Update on my situation with the Vatican and the Redemptorist authorities

Clarity and brevity can be rare enough commodities in theological writing. A new book, due out later in the year, by the Augustinian theologian, Gabriel Daly, is a great example of both, especially in the little section that deals with myself and my saga with the Vatican. This is what he says:

The case of Tony Flannery is fairly well known, owing to his courage in exposing the actions of his victimisers. His book, A Question of Conscience gives a personal account of the CDF’s pursuit of him. As a founder of the Association of Catholic Priests he has been in the Vatican’s sights and has been the subject of close investigation. I focus here on an article he wrote for the journal Reality, because it reveals that the CDF is not merely tyrannical; it can be theologically inept. In the course of his article he writes “whatever Jesus intended, I don’t think anyone can credibly claim that he intended the type of system we now have in the church.” “I no longer believe that the priesthood, as we currently have it in the Church, originated with Jesus.” His views here are both theologically and historically unexceptionable. His attackers have simply failed to reckon with his qualification “as we currently have it in the Church”. Their view seems to be that everything we have in the church today can be attributed to the authority of Jesus – which is palpably untrue.

I always thought that was an obvious point, but since I am not a theologian, and my colleagues in the Redemptorists who are qualified in this area didn’t pick up on it, I thought I might be wrong. I am grateful to Gabriel for bringing this out, and I am looking forward to the publication of his book.

Other small developments in relation to my situation. Because Cardinal Levada, in a visit to Ireland some months ago, declared that I was ‘formally in heresy’, I looked for some response from my Redemptorist authorities to ascertain if they agreed with this assessment. The response I got from the Superior General, Fr. Brehl, is as follow:

Once again I assure you that I have never received any notification that you are “formally in heresy”. I do not think that there is any need for a process to determine if you are “formally in heresy”. Such a charge has not been levelled against you.

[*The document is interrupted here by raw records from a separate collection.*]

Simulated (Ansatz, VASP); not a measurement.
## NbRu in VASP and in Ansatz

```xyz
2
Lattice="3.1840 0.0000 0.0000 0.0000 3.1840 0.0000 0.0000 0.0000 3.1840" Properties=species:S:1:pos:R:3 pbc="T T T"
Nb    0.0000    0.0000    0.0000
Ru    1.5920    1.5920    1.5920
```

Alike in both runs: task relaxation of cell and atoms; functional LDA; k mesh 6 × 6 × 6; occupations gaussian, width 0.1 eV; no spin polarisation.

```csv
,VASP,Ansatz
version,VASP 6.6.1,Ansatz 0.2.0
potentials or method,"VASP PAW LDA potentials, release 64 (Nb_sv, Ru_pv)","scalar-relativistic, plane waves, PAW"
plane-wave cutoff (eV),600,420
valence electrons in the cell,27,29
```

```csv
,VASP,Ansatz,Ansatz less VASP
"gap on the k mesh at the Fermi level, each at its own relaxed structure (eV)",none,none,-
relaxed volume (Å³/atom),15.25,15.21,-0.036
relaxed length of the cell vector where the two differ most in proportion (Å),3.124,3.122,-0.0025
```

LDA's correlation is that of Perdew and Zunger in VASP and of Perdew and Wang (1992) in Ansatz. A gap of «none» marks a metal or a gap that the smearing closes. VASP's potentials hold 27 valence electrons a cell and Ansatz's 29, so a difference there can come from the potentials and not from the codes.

And from my own Provincial, Fr. Kelleher, the following:

Fr. Brehl sent me a copy of his response to you last Thursday (and I’m sending a copy of this response to him as you’ll see above). I understand and fully accept his point that as he has never received any notification that you are “formally in heresy,” his judgement is that there is no need for a process to determine if you are “formally in heresy”.
In my turn, I have no reason to believe that you are “formally in heresy,” despite periodic reports in some sections of the media. I brought reflection on this matter to the OPC and EPC last Friday and from those conversations it is clear that as a leadership team, we do not understand you to be “formally in heresy.”

He did add this sentence: ‘That said, there’s no doubt that you are in a very challenging and difficult situation.’

So that is where I am in relation to Church authorities. I find it hard to understand. Gabriel Daly’s commentary on what I was accused of is hard to dispute. If I had the opportunity to dialogue with the CDF I would love to hear their response to it. The Redemptorists are clear that I am not a heretic, but yet they say I am in a very challenging and difficult situation. It seems to me that it is the Redemptorist authorities that are in a ‘very challenging and difficult situation’ They know that there is no justification for banning me from ministry, but they are afraid to take a stand against the CDF, even though Pope Francis has created the climate in which this is very possible.